At the 2015 Paris Climate Conference, the government of South Korea announced that it will launch a clean-energy project aimed at making Jeju Island carbon-free by 2030. This government’s project falls under its greater 2030 initiative to reduce South Korea’s greenhouse gas emissions by 37 percent.
According to a 2019 study, South Korea is the seventh-largest greenhouse gas emitter and eighth-largest energy consumer in the world. The government developed grids during the second Jeju Project and is using them to determine the technology it requires to sustain the 2030 project to reduce its greenhouse emissions.
The First Jeju Project
The government launched the first Jeju Project in 2009. The project’s mission was to implement smart grids on Jeju Island to test the technologies necessary to aid new renewable energy sources. The project tested technology for renewable energy sources such as wind and solar power and electric vehicle charging stations. The government worked with 168 private companies and spent a combined total of $208 million to cover 6,000 homes in this project. Through building smart grids in Jeju, both the government and private companies worked to do the following:
1. Create a foundation for efficient energy consumption.

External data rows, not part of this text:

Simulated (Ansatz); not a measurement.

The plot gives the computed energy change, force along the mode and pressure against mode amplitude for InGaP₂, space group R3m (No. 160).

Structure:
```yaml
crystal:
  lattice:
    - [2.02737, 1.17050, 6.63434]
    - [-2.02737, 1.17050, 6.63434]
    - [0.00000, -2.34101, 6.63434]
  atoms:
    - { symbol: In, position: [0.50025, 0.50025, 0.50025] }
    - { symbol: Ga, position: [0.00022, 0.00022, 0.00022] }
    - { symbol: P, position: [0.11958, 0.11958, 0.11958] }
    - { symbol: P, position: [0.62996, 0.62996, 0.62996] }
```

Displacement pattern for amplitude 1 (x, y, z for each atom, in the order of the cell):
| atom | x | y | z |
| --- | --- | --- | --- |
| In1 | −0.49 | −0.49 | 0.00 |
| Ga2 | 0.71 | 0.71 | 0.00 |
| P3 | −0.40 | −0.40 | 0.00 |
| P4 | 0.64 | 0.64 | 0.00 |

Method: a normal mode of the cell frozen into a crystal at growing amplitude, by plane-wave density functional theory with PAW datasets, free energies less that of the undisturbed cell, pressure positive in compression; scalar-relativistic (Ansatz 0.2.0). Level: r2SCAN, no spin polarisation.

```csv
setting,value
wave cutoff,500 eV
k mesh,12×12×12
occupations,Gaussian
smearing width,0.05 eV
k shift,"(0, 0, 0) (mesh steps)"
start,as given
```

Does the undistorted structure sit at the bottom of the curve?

2. Create the structure for an expansive distribution of electric vehicles.
3. Manage clean energy.
4. Provide new electricity services.
Utility services’ participants that utilized the smart grid could routinely check for and avoid residents who over-consume electricity. That way, they could utilize the system to optimize efficient electricity consumption on the island.
By utilizing smart grid technology, the South Korean government tackles its 2030 project to make Jeju Island carbon-free in the following three phases: transforming Gapa Island into a carbon-free model for Jeju Island, increasing Jeju’s renewable energy shares by 50 percent by 2020 and making Jeju a carbon-free island by 2030.
Second Jeju Project Set to Make Island Carbon-Free by 2030
In the long-term effort to make Jeju Island carbon-free, government municipalities implemented smart grids and renewable energy on Gapa Island as a pilot test. They installed two wind-power generators and solar panels for 49 of 97 homes. Moreover, they provided both electric vehicles and home energy management services for every home to preserve energy.
As estimated in future projections, Korea’s government will easily increase Jeju’s renewable energy shares by 50 percent in 2020. As estimated in the 2019 COE report, wind and solar power can provide around 6,561 gigawatt-hours of electricity on Jeju’s Island. In addition, Jeju Island residents collectively consume less electricity than these renewable energy sources can provide. Therefore, Jeju residents already have a surplus of renewable energy. By the year 2020, both the government and local investors will install “one gigawatt offshore wind power, 350 megawatts inland wind power and 30 megawatts solar power.” These will account for about 68 percent of Jeju’s total electricity demand of 5,268 gigawatt-hours.
Island Residents Experience Renewable Energy Surplus
Through launching smart grids on Jeju Island and increasing Jeju’s smart grids and renewable energy share, the South Korean government looks toward making Jeju Island carbon-free. The government plans to increase offshore wind power and electric vehicle use from 852 to 377,000. It will also implement 225,000 chargers on the island to meet this goal.
After the government implemented smart grids and renewable energy on Gapa Island for a Jeju Island pilot test, Gapa Island residents experienced a surplus of renewable energy. The two wind turbines implemented on the island generate around 500 kWh and the 49 solar panels produce 174 kWh. Since Gapa residents use around 230 kWh, the leftover energy keeps in an energy storage system (ESS) for later use.
Setting a blueprint, Gapa Island’s micro-grid pilot became an example for Jeju Island. With a successful sustainability track record on Gapa Island, the South Korean government looks toward making Jeju Island carbon-free and setting a clean energy blueprint for the world to follow.